Showing posts with label code words. Show all posts
Showing posts with label code words. Show all posts

Friday, October 24, 2008

Three Little Words: We'll Talk Later

The New Pastor has been with our church a while now. Not unexpectedly, the first few services he wasn't used to our church's normal order of worship. There were a few slight rough spots. It was not a big deal -- except, I was sure, in the mind of the narcissist. After all, an entire congregation was watching. Ouch.

The church staff are known to make friendly jabs at each other during Sunday services. This past week, it was the new pastor's turn to be on the receiving end. A comment was made about the rough spots. Anyone else would have taken it as a moment of friendliness that just happened to mention the understandable mistakes by someone new. The new pastor's quiet reply of "we'll talk later" was obviously not a continuance of friendly repartee.

I have no idea what actually happened behind the scenes and I like it that way. I've spent more time than I care listening to the rantings of a narcissist who believes he's been slighted. When it came to his job, its impact was felt for weeks and even months. I feel for the pastor's wife and children.

I am comforted, however, in my belief that if there were anyone able to handle the workplace ramifications, it's our church's senior staff. They're not wishy-washy. They know where they stand and why they stand there. Given that the common wisdom is there's really no way to reform a narcissist, perhaps this guy has a chance to experience the one surefire way of reform: God's grace.

Sunday, October 19, 2008

My Narcissist's Code Words

When my mother would get angry with my father his typical reply, said with an annoyed voice, was "Oh Susan!". The translation: "Oh no, here you go being unreasonable *again*!". It was one of the family codes. The meaning was clear: there was no use trying to discuss it with him; he didn't believe your premise was even valid; you were over reacting and that's all there was to it. It was the perfect brush off. The words weren't offensive. If someone from outside the family heard them, they wouldn't think anything of it. Yet, it elicited the desired response.

It didn't take long before she was so overwhelmed with life with her narcissistic husband, that she crawled inside her own shell. By the time I was eight years-old, she was in self-preservation mode. This self-preservation quickly became self-absorption.

His brush off for me was different. It was a humorous phrase. People outside the family would likely smile if they heard it. It's sting was in the way it mocked my feelings. It made a joke of them. When I was young, even after hearing the phrase, I would still try to explain. He would only smile and repeat it, multiple times, if necessary. It was infuriating.

The phrase itself, I can't bring myself to say, or type, or even put the words together in my head. It's actually quite a clever saying and requires some thought to figure out, or at least it did when I was a child. In essence it says: you may or may not get over it, but either way it'll be a long time before it happens. In context it meant: your concern doesn't matter.

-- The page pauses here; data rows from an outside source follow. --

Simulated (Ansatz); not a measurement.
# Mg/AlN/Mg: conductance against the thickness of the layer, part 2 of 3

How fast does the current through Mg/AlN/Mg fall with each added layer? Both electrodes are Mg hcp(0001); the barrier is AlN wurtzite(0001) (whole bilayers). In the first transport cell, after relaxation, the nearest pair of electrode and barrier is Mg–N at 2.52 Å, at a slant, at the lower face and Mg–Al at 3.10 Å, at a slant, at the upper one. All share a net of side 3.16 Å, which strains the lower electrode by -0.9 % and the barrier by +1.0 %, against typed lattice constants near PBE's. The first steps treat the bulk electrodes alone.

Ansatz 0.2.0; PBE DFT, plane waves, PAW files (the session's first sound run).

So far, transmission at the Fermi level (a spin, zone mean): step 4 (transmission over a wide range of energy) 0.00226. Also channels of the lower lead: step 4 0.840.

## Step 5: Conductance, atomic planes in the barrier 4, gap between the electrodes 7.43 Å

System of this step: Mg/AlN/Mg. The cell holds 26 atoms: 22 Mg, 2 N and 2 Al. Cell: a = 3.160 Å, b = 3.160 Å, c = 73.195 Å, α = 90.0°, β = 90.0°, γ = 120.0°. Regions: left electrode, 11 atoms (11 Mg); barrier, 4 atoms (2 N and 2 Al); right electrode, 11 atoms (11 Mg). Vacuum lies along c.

Some years later I wondered why I no longer told my parents about events in my life. It's only since I've learned about narcissism and NPD, that I see why sharing the events of my personal life with them was so distasteful. Even good events in my life were only worthy of notice if my father approved of them. By the time I was an adult, good events in my life were only worthy of his notice if they had some benefit for him.

There is at least some peace in knowing why I feel such apathy toward my parents. The peace, however, is tainted with sadness.